20 government soldiers killed, say Taliban

The Taliban say they have killed 20 government soldiers in an attack on a US convoy and an Afghan government post in the south of the country.

US forces do not control the Afghan-Pakistani border


The audacious attack took place on Saturday near the town of Spin Boldak and involved around 100 Taliban fighters.

After the assault, US-led forces pursued the fighters into the surrounding hills and called in air support from Apache helicopters.

The Taliban said they suffered only two dead and two wounded in the fighting before making a tactical withdrawal. 

US admits casualties

However, the US army has given a different version of events.

US military spokesman Colonel Rodney Davis confirmed on Monday that Taliban guerrillas had stepped up attacks in southern Afghanistan, and had wounded nine coalition soldiers during the Spin Boldak attack.

But he said between 22 and 24 Taliban fighters had been killed in the fighting on Saturday, and five suspects were taken into custody the following day after an arms cache was discovered.

Davis said Special Operations Forces and Afghan militia patrolled the scene of the fighting on Sunday “finding indicators of wounded enemy, including clothing, shoes, discarded equipment, expended ammunition and RPG casings”.
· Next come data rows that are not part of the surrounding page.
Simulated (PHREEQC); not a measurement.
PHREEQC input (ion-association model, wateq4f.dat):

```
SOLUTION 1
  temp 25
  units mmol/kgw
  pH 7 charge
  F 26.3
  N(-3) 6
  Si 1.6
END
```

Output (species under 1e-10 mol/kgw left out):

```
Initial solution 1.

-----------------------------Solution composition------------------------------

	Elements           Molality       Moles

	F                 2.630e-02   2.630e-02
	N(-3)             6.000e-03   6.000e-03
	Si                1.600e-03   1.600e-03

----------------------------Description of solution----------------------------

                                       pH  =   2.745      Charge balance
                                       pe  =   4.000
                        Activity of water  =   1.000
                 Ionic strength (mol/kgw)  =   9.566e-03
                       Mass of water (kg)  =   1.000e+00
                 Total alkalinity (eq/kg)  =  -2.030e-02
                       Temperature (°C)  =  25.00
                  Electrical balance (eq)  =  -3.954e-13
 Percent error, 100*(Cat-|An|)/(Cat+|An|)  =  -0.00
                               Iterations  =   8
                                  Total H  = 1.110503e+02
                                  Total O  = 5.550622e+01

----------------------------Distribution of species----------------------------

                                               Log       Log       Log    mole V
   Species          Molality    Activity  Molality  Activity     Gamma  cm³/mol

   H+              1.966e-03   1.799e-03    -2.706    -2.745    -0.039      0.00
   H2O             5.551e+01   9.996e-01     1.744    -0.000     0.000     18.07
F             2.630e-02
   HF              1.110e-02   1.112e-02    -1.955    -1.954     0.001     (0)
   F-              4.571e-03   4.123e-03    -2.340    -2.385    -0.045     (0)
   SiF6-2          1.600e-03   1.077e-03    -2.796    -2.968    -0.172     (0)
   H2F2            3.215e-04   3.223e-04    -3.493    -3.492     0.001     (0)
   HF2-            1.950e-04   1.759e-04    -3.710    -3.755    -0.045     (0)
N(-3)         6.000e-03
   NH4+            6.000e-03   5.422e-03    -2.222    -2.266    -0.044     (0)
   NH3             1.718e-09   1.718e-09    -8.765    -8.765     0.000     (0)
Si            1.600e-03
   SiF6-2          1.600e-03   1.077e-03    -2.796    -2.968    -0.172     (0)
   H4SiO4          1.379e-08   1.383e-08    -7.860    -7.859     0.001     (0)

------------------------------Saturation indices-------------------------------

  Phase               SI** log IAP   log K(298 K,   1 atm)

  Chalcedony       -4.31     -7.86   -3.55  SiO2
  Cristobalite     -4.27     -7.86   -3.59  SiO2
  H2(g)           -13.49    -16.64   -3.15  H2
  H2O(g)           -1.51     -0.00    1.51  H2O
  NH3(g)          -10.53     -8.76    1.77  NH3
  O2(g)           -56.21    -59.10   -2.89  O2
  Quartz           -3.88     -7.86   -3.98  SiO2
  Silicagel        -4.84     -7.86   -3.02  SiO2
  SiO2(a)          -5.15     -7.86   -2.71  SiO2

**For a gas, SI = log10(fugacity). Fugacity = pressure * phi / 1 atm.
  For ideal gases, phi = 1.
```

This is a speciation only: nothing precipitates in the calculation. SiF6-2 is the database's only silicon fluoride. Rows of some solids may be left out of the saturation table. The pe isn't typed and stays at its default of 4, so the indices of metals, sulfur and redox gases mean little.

He added there was another firefight on Sunday with five Taliban fighters who subsequently escaped.
   
But senior Taliban intelligence official Mullah Abdul Samad said he had taken part in the fighting and challenged the Americans to substantiate their version of events.

“If this is correct, then we challenge them to show the bodies of these Taliban fighters,” he said.

Daily attacks
   
The Spin Boldak attacks come at a time when the 146,000 US-led troops in Iraq are coming under almost daily assault.
 
But Colonel Davis said he saw no connection between the insurgent attacks in Afghanistan and the guerrilla campaign in Iraq.

“Iraq and Afghanistan are different countries. It is not the effect of that,” he said. 
   
The US-imposed Kabul government has repeatedly expressed concern about Taliban leaders co-ordinating attacks from Pakistani territory, but Islamabad says it is doing its best to secure the long border between the two countries.
   
In a series of attacks since Friday, five Americans and four Italian soldiers have been wounded in the country’s volatile south and east.

“They could not attack without the support of Pakistan,” Spin Boldak’s deputy security chief Mullah Abdul Mannan said.

More than 11,000 foreign troops have been in Afghanistan since 2001, when a US-led force overthrew the Taliban whom they accused of sheltering Osama bin Laden’s al-Qaeda network.